Every business consumes, produces, stores and uses data. The stats are mind boggling. According to IBM, there’s currently in excess of 2.7 zettabytes of data in the digital universe, and we’re creating an additional 35 zettabytes every year.
This data offers us huge potential across all aspects of our business. But it needs to be sifted and sorted, analysed and understood. Too much raw data and we’re overwhelmed. But the alternative - reports compiled of averages that don’t paint the whole picture - means we can miss the subtleties of what’s really happening.
This is particularly true when it comes to assessing human experience - the feeling a person has when interacting with the digital world.
The systems performance data that most network and application monitoring tools collate use averages across set time periods - measurements might be taken once every five minutes or once a day. But these numbers don’t express a whole start-to-finish conversation and the way that the human being involved in that digital process has experienced it.

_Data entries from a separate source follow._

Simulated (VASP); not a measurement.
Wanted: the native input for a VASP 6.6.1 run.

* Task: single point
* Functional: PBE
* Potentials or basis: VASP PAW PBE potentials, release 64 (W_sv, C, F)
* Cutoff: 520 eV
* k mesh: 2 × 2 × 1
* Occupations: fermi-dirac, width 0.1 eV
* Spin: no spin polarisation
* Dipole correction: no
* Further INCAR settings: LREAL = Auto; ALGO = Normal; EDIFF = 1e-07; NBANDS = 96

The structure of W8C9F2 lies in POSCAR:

The thing is, people aren’t like machines. Where you have a machine to machine relationship, averaged numbers are helpful because those machines are predictable within certain parameters. With a human to machine experience and particularly a human to human one, you have to factor in an understanding of people - their emotions, their behaviours, their psychology.
When you have a person interacting with a system or using a system to connect with another person, it’s not good enough to say, “The process worked.” You can’t look at a graph and understand how a person felt about their experience.
The process may have worked technically - for example, an employee may have been able to create an internal report and log it on the system. But if that employee found it frustrating to use the system because it was glitchy and only worked intermittently then you have an impact. An impact that you can’t quantify with averages.
Why does it matter if this employee is frustrated? Well, they might get distracted from the task because it’s taking too long, reducing their focus. If they start multitasking, their efficiency and productivity is likely to drop.
They might get so annoyed that they decide to start looking for a new job with a company whose systems actually work properly. And we all know the cost of replacing an employee (it is around one third of their annual salary - so £15,000 for someone earning £45,000 a year).
And what if the process they’re completing is a customer facing one, for example a form used by a customer service operative in a call centre? Then you’ve got reputational damage too.
The customer is frustrated. Brand loyalty is impacted. They might, if the problem persists, withdraw their business, impacting revenue. As we all know, customer acquisition is a lot more difficult - and expensive - than customer retention.
Bringing this back to technical data and averages, what’s important to remember is that people do not operate on a linear model. A decrease of 10% in call quality won’t automatically lead to a 10% drop off in people using the system. It might cause a drop off of 5% for the first decrease in quality, a 30% drop off for the second, and by the time you get to the third, everyone’s gone.
So just knowing what your average latency is over a 24 hour period really doesn’t give enough information about whether the people using your systems are actually having a good experience or not.
Technical data is vital and averages serve a purpose, but to impact on a strategic level - to direct how we keep our teams motivated and our customers engaged - we need to understand, monitor and improve human experience too.